Black hat vs White Hat defined

Seo’s talk in ways that are hard enough to understand, but sometimes we use nomenclature straight out of a John Wayne movie.  The good guys wear white hats, and the bad guys wear black hats.  In SEO terms, we warn that ‘black hat’ techniques can lead to a possible temporary boost in ranking, but we stress that solid long term success requires the use of white hat techniques.

Bing has published a series of advisories for webmasters as follows;

  1. Use valid XHTML or HTML, use the W3C validator.
  2. The <title> tag should contain between 5 and 65 characters.
  3. the Meta Description tag should contain between 25 to 150 characters.
  4. the Meta Keywords tag should contain less than 874 characters.

I don’t know what the penalties on Bing are for violating these guidelines, but I can say that any

good promotion should not be overwhelming to either man or machine.  For example, a dry cleaner that uses every popular keyword including ‘bikini pics’ is not really being honest.  Black hat techniques don’t depend on honesty, they only seek traffic.
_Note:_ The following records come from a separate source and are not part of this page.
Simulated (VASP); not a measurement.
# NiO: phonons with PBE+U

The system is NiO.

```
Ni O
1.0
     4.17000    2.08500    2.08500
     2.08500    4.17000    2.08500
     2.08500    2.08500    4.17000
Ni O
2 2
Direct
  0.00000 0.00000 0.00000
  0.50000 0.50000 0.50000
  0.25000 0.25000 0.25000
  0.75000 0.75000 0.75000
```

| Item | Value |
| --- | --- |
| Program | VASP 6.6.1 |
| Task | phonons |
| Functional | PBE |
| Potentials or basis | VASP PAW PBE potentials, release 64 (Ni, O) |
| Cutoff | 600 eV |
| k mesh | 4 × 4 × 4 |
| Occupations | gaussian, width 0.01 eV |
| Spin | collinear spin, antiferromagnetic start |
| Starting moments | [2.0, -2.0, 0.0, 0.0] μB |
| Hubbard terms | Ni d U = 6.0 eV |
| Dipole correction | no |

The problem for a legitimate dry cleaner is that the traffic that comes from ‘bikini pics’ does not lead to revenue.  The search engines can tell this in advance by heuristically comparing the keywords to the real content and message of your site and they assign a value to the keywords as they pertain to your website, and where your website does not match the hype, that hurts the value they give to your website.

There are two google categories that websites with shady optimization techniques can fall into, the google penalty box, and banned.  The banned category is generally reserved for websites that either went so far overboard in the black hat techniques that it is ridiculous, and websites that generally got hacked.  Web sites big and small get hacked, even I had a web-site hacked, where I had failed to apply all the controls on user input that I should have.  A Malaysian hacker using javascript injection managed to replace my clients home page with a spoof page.  There were two funny things about this situation, I didn’t care, because my insolent customer had failed to pay his bill with me, and when I caught it, in only a few hours, no penalty got applied to the website I managed.  So I took it down entirely.  Hah!  But besides being banned, there is the penalty box, where url’s promoted with lousy SEO techniques end up.  We have worked with these situations, and with google to get these URL’s out of the penalty situation.